It’s 7: 25 on a Monday evening. Over the past few minutes, 67 members of the Whitehorse Community Choir have arrived at the Whitehorse United Church and taken their places.

Microphone in hand, Barbara Chamberlin calls out, “OK, let’s stand up. Let’s have a massage.”

The atmosphere is lighthearted as the singers turn in their pews and give each other shoulder rubs.

What follows resembles a gym class: shoulder rolls, bending, trees-in-the- wind stretching exercises, hip rolls, knee bends, breathing drills, face massages, wide-mouthed yawns.

Regardless of age, size, or gender, nobody holds back. These people are having fun.

At exactly 7:30, Chamberlin says, “OK, we’re going to go right through it and fix little things. Does everyone have their pencils?”

A small “Shush” from the front and there is immediate silence.These 67 people – as well as Chamberlin and accompanist Barry Kitchen – are here for one purpose: to perfect the choir’s interpretation of Wolfgang Amadeus Mozart’s beautiful and complex Requiem Mass in D Minor.

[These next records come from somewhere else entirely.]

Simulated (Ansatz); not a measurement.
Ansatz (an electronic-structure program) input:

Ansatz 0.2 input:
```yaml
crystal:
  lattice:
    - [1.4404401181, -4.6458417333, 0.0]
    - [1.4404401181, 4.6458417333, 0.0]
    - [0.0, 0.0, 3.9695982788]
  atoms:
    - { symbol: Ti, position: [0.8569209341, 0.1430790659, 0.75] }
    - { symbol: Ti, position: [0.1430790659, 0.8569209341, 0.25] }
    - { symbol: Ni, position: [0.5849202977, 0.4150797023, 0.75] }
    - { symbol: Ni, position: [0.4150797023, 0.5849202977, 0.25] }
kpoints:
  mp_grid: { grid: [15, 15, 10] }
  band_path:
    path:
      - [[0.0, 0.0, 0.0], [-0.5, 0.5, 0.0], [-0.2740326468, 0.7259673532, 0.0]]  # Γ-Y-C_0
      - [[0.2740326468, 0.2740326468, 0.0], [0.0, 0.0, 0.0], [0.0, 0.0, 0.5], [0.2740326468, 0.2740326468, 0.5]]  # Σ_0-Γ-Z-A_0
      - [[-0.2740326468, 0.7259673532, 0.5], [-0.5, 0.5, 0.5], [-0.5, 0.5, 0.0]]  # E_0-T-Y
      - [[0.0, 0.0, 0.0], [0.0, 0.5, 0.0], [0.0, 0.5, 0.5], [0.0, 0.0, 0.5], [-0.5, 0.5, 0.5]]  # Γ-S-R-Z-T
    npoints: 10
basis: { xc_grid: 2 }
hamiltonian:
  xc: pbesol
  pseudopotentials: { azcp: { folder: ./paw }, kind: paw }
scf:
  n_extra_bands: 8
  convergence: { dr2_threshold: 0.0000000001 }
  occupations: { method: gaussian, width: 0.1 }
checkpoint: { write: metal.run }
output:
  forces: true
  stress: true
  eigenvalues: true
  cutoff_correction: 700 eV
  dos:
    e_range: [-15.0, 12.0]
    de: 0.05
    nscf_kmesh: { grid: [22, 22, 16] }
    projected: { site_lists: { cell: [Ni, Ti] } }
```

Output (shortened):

This is Chamberlin’s sixth season directing the choir. The groundwork for taking on this challenging work has been under construction for awhile, she explains.

“We did ‘Lacrimosa’ my first term of conducting, and I just started exploring from there, because we’ve all heard ‘Lacrimosa’ and probably ‘Dies Irae,'” she says.

“Then you get into some of the other pieces, and they’re beautiful, well-crafted and amazing pieces. We started about two and a half years ago doing two a term, so we had actually done a good part of the Requiem before we started in January.”

The Requiem was Mozart’s last composition, begun as a commissioned piece just three months before his death at the age of 35.

Parts of the score (just how much is still disputed) were completed by other composers so that Mozart’s widow could collect the badly-needed final payment from the secretive Austrian Count who had commissioned it.

As a musical setting of the Roman Catholic liturgy for someone who is deceased (“requiem” means “rest”), the work is sung entirely in Latin.

“Latin is a really good language to sing in,” Chamberlin explains. “The vowels are very pure. When you get everybody on the same vowel at the same time, the focus becomes very similar and we get this great sound out of it.”

Carl Rumscheidt has sung bass in 10 to 12 concerts since joining the choir ten years ago. The language of the Requiem, he admits, can pose challenges.

“We’re singing in a language that none of us understands, and we’re not all singing the same words at the same time,” he says. “Unless you’re paying really close attention, you can lose it quickly.”

Still, he’s proud of the choir’s approach to the task.

“My sense is that people came out this time because they wanted to be part of something really interesting. And it’s felt positive, right the way through.”

Both Chamberlin and Rumscheidt acknowledge the role played by Brainerd Blyden-Taylor, founder of the renowned Nathaniel Dett Chorale, who worked with the choir earlier this month, focussing on such things as diction and tone production.

“Barb works on that a lot, and Blyden-Taylor was relentless on that,” Rumscheidt says. “To do this piece right, you’ve got to get that.”

Another member who appreciates Blyden-Taylor’s input is tenor Trevor Ratcliff, a newcomer to the choir whose last public singing was in a high school musical years ago.

“The experience was unbelievable. I learned so much about choir, and just my own individual voice. It was fabulous.”

Ratcliff regrets waiting so long before joining the choir, but relishes the experience.

“Just singing with a group was definitely a challenge, because I had not ever done that before. The piece itself is certainly a challenge; it has a lot of notes.”

As the choir – now up to 73 members – works its way through “Requiem aeternum” and “Kyrie eleison” the focus on both musical and lyric precision is obvious.

When Chamberlin gets the singers onto their feet for “Dies Irae”, the church’s laminated beams vibrate almost visibly from the explosion of sound.

But why do so many people, ranging from a teenaged bass to long-time members well past their teen years, volunteer every Monday evening – and more – to do something so demanding?

Rumscheidt sums it up this way:

“In every practice you end up doing a couple of things really well, and there’s that instant sense of, ‘Hey, we just did something good and something nice.’ I never, ever leave a practice not feeling better than when I went in.”

The choir’s Requiem will feature soloists Sonja Anderson (soprano), Anna Tamm-Relyea (alto), Roelof Oostwoud (tenor) and Gary Relyea (bass).

The 30-piece orchestra will include members of the Suzuki Senior Strings, as well as concertmaster Robert Richardson, Jr. and two colleagues from the Suzuki program at Manitoba’s Brandon University.

The Persephone Singers, the Neptunes and the Chamber Choir will also be part of the two performances, May 6 and 7 at the Yukon Arts Centre, starting at 8 pm.